The Bay of Kotor
in southwestern Montenegro
is a winding bay on the Adriatic Sea. The bay, once called Europe
's southernmost fjord, is in fact a ria of the disintegrated Bokelj River which used to run from the high mountain plateaus of Mount Orjen. It is an important tourist attraction in Montenegro. The Verige strait represents the narrowest section of the bay and is located between Cape St. Nedjelja and Cape Opatovo; it separates the inner bay east of the strait from the remainder and belongs to the Natural and Culturo-Historical Region of Kotor, a World
Heritage Site. Montenegro is planning to build a bridge to span the strait, the so called Verige Bridge.

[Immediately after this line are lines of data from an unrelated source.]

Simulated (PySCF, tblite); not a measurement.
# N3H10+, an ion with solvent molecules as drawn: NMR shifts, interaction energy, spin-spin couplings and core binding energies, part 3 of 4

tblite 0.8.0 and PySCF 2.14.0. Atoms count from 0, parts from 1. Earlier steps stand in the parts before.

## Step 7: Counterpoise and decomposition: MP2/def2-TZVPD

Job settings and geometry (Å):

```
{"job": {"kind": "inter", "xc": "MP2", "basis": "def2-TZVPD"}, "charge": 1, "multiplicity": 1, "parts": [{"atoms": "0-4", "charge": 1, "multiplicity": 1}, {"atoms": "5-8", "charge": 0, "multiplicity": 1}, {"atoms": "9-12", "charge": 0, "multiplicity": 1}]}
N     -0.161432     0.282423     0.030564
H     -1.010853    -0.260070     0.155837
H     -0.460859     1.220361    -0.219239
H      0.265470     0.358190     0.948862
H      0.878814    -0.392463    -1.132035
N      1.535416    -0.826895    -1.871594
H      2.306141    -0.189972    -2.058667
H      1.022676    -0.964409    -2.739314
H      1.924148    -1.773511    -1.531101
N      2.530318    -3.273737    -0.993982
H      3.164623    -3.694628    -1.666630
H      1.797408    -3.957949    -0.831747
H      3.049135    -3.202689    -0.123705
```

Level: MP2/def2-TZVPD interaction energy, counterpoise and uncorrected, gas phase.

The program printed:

The bay has been inhabited since antiquity and has some well preserved medieval towns. The picturesque towns of Kotor, Risan, Tivat
, Perast, Prčanj, Herceg Novi, and Budva
, along with their natural surroundings, are major tourist attractions. The religious heritage of the land around the bay — its numerous Orthodox and Catholic Christian churches and monasteries — makes it one of the major pilgrimage sites of the region.
The nearby hamlet of Risan was a thriving Illyrian city called Rhizon as early as 229 BC and gave its name to the bay, then known as Rhizonicus Sinus. Queen Teuta of Illyria retired from Shkodra to Rhizon. Rhizon eventually submitted to Rome in 168 BC, at the same time that Acrivium, or Acruvium, the modern Kotor, was first mentioned as a neighboring city. Kotor has been fortified since the early Middle Ages, and was one of the more influential Dalmatian city-states of the Romanized Illirians throughout the period. It later passed to Bulgaria
and then to Serbia
before becoming a part of the medieval Bosnian state. Its merchant fleet and importance gradually increased, and after the fall of Serbia to the Ottoman Empire in the late 14th century, Kotor was seized by the Venetian Republic.
Part of the Bay of Kotor area was conquered by the Turks at the end of the 15th century, and the Venetian Republic held the southern part with the city of Kotor. The Turkish part was retaken at the end of the 17th century and the whole area became part of the Venetian Republic, with the name of Albania
Veneta. Until the 20th century the difference between the two parts was visible because the former Turkish part had an Orthodox majority, and the part that was under Venetian rule had a Croat Catholic majority.
Ethnic Groups In Boka
Montenegrins & Serbs
Slavic tribes including Croats and Serbs settled around the Bay of Kotor in the 7th century. The region was divided between tribes, the Docleans and the Travunians. When the autonomous Serbian Orthodox Church was established in the 13th century, one of its first eparchies was established in Boka.
The towns of Kotor, Perast, Tivat, Dobrota, Prčanj, Herceg-Novi and Budva had a Croatian Roman Catholic majority in 1910. The Bokelj Marine 809 (Bokeljska mornarica 809) is a Croat fraternal society whose aim is to preserve maritime tradition. In 1893, the Croatian Home (Hrvatski dom) was opened in Kotor.
The bay is composed of several smaller broad bays, united by narrower channels, forming one of the finest natural harbours in Europe. The bay inlet was formerly a river system. Very intensive tectonics and karstification processes led to the disintegration of this river. After heavy rain the famous waterfall of Sopot spring at Risan appears, and Škurda, another well-known spring runs through a canyon from Lovćen. The outermost part of the bay is the Bay of Tivat (Teodo) and a small naval port, currently being transformed into a state of the art super yacht marina, Porto Montenegro. On the seaward side, there is the Bay of Herceg Novi (Castelnuovo), which guards the main entrance to the Bay of Kotor. The inner bays are the Bay of Risan to the northwest and the Bay of Kotor to the southeast.
The Bay of Kotor lies within the Mediterranean and northwards the humid subtropical climate zone, but its peculiar topography and the high mountains make it the second wettest place after Japan
’s Kii Peninsula in Eurasia north of the Himalayas. The littoral Dinarids and the Prokletije mountains nearby are the wettest place in all of Europe, leading to small glaciers surviving well above the 0 °C (32 °F) mean annual isotherm. Just as the monsoon rain of eastern Asia
is seasonally distributed, so too November thunderstorms sometimes pour 2,000 litres of water in several days, while August is frequently completely dry, leading to forest fires. With a maximum discharge of 200 m³/s, one of the biggest karst springs, the Sopot spring, is a remarkable indicator of this seasonal variation. Most of the time it is inactive but after heavy rain a remarkable waterfall appears 20 m above the Bay of Kotor.